A lawsuit against Donald Trump was issued by Eddy Grant over the use of his 1983 ear worm “Electric Avenue”. Trump utilized the song in an online ad for his 2020 presidential campaign the featured a cartoon version of Joe Biden as an old-fashioned train conductor.
In response to the lawsuit Trump argued that his use of the song was copyright fair use.
“The purpose of the Animation is not to disseminate the Song or to supplant sales of the original Song,” stated a motion to dismiss. “Here, a reasonable observer would perceive that the Animation uses the Song for a comedic, political purpose — a different and transformed purpose from that of the original Song.”
New York federal judge John Koeltl ruled on the case today in favor of Grant, characterizing the ad as “wholesale copying of music to accompany a political campaign ad.”

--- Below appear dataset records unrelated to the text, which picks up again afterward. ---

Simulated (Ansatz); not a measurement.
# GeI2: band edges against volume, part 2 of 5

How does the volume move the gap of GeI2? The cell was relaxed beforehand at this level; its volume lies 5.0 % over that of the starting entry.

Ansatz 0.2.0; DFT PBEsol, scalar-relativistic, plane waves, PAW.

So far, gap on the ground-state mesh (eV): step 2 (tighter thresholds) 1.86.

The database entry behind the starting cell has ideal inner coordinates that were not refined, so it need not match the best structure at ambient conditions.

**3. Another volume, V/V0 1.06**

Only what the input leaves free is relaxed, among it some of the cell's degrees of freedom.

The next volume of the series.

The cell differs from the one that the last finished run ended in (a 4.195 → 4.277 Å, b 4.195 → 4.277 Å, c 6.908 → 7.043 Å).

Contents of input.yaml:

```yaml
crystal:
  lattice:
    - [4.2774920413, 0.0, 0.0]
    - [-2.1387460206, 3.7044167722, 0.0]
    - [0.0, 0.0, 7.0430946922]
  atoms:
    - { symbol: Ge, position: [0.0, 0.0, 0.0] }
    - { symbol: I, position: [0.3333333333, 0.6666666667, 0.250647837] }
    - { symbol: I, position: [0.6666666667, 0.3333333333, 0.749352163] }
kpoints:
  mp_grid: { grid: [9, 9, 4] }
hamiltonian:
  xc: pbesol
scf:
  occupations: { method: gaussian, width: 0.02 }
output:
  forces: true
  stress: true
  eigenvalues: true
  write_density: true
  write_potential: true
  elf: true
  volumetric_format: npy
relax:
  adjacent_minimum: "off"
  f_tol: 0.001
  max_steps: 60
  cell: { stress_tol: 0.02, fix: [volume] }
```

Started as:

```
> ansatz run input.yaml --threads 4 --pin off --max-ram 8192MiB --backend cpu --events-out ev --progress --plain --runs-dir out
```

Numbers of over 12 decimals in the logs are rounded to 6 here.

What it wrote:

Trump’s argument “misapprehends the focus of the transformative use inquiry,” he writes. “While it is true that the animation is partisan political commentary and the song apparently is not, the inquiry does not focus exclusively on the character of the animation; rather, it focuses on the character of the animation’s use of Grant’s song.”
Koeltl called on the precedent set by a recent appellate decision over Andy Warhol art that provides guidance that “where a secondary work does not obviously comment on or relate back to the original or use the original for a purpose other than that for which it was created, the bare assertion of a ‘higher or different artistic use,’ is insufficient to render a work transformative.”